That leads us to problem #2: not every user application can or should be be shoehorned into a Web browser -- at least, not without serious reduction of functionality or flexibility. Even ways to extend browser functionality like Flash or Silverlight (or even Java) run into walls that simply aren't there when you use a standalone app -- and create whole new walls of their own. It's starting to feel like a twist on an old cliché: when you build a browser, everything look like a Web page.

A good example of this kind of behavior is when some Web designer uses Flash as the way to put content on or navigate a Web site. Suddenly, you can't bookmark anything, you can't swipe and paste text, form-input boxes can no longer be managed with JavaScript (something I rely on a lot with GenPass), and so on. This all despite the fact that Flash has been around for a long time.

Many people are probably not going to be as worried. A friend of mine, who uses Google's application services for a lot of things, prefers Web-based stuff because it means he can log in from anywhere and get things done. Fine. But I'm coming at this from the point of view of someone whose entire needs are not fully satisfied by the grade of applications that can be delivered through a browser. At least, not yet. If Chrome can change that, great.

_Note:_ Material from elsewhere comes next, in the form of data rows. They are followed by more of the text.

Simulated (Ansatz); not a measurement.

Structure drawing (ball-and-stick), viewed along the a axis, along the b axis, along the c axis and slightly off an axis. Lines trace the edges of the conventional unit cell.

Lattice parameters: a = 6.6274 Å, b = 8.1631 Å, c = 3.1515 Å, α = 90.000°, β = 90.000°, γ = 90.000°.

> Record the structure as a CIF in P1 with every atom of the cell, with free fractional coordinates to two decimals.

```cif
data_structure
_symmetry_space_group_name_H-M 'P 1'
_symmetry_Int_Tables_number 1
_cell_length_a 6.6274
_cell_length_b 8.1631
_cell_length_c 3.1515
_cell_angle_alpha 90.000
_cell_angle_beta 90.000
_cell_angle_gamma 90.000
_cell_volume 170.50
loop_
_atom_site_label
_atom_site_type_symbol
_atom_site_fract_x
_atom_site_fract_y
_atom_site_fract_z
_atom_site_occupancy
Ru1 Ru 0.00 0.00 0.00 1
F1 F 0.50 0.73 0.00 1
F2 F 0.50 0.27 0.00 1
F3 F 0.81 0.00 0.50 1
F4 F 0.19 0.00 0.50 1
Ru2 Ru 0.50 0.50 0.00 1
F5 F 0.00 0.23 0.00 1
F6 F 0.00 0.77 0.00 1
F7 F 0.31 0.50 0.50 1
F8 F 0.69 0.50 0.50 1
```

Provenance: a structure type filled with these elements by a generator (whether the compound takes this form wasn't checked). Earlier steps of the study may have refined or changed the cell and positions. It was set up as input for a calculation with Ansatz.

That said, I reserve the right to be hesitant. I'm worried that the mad rush to put everything from word processors to image editors on the Web will create a whole new breed of unintentionally crippled software, and make the Web all the more siloed in its standards and jury-rigged in its behavior.

[Addendum re: WebKit, the rendering module in Chrome -- People have contacted me (apart from the comments here) to let me know how WebKit is highly standards-compliant. That's good news, but at the same time, it's still being wrapped up in a whole new application -- with, again, all of its own quirks, corner cases, etc. And entirely aside from that, I still have issues with the drive to make Web browser versions of many kinds of applications that current Web standards -- the ones everyone is currently coding to and using -- were never intended to support.]